Richard Dawkins interviews the ABC

Richard Dawkins interviews the Most Rev. Rowan Williams, The Archbishop of Canterbury. Dawkins asks how Williams reconciles his scientific view of evolution with believing in miracles:

Comments (2)

I think I am most impressed with Rowan Williams when he is doing precisely this--talking about faith in the context of the Bible and history. It is when he attempts to deal with the politics of the church that he seems to get in trouble. To use a metaphor from the video, it seems like Rowan Williams is most comfortable with the language of poetry when the language of politics is most decidedly prose.

On the flip side, the challenge for us is how to appreciate the current ABC's poetic nature, mind, and viewpoint in solving some of the nuts-and-bolts issues we face in the church. Certainly Jesus was poetic in much that he said and did, and yet there was a practical side to him as well. Much to think about...

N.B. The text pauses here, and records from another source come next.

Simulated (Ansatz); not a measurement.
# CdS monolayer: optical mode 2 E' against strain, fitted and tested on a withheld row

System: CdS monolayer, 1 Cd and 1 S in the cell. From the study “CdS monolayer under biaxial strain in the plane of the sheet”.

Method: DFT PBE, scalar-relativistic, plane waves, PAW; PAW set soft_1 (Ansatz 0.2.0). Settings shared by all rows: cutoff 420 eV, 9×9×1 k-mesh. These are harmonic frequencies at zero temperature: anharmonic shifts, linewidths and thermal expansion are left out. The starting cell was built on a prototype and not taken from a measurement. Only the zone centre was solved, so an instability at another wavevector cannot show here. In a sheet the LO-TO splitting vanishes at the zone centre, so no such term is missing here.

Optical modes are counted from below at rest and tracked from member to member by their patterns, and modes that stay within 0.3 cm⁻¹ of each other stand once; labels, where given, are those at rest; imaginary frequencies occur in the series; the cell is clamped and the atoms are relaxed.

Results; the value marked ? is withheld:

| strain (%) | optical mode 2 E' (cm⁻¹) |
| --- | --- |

I found Rowan less than persuasive in his rhetoric, as in his phrase "not a suspension of the laws of nature but nature itself opening up to its own depths." This is almost a parody of church double-talk. Both Dawkins and Rowan agree this is poetic language, that is, not advancing any argument. Interestingly, they both assume that it should be easy to separate out poetry from prose, as if poetry were merely, as Alexander Pope said, "nature to advantage dressed what oft was thought but ne'er so well expressed." Poetry is far more than ornamentation. Both of them seem too willing to accept terms as is. Physis in Greek, for example, as Heidegger pointed out, has different connotations than the static Latin "natura."

In theology he seems as evasive as in church politics.

A suspension of nature and nature opening itself up to its depths both seem to be ways of saying the speaker doesn't know what he or she is saying.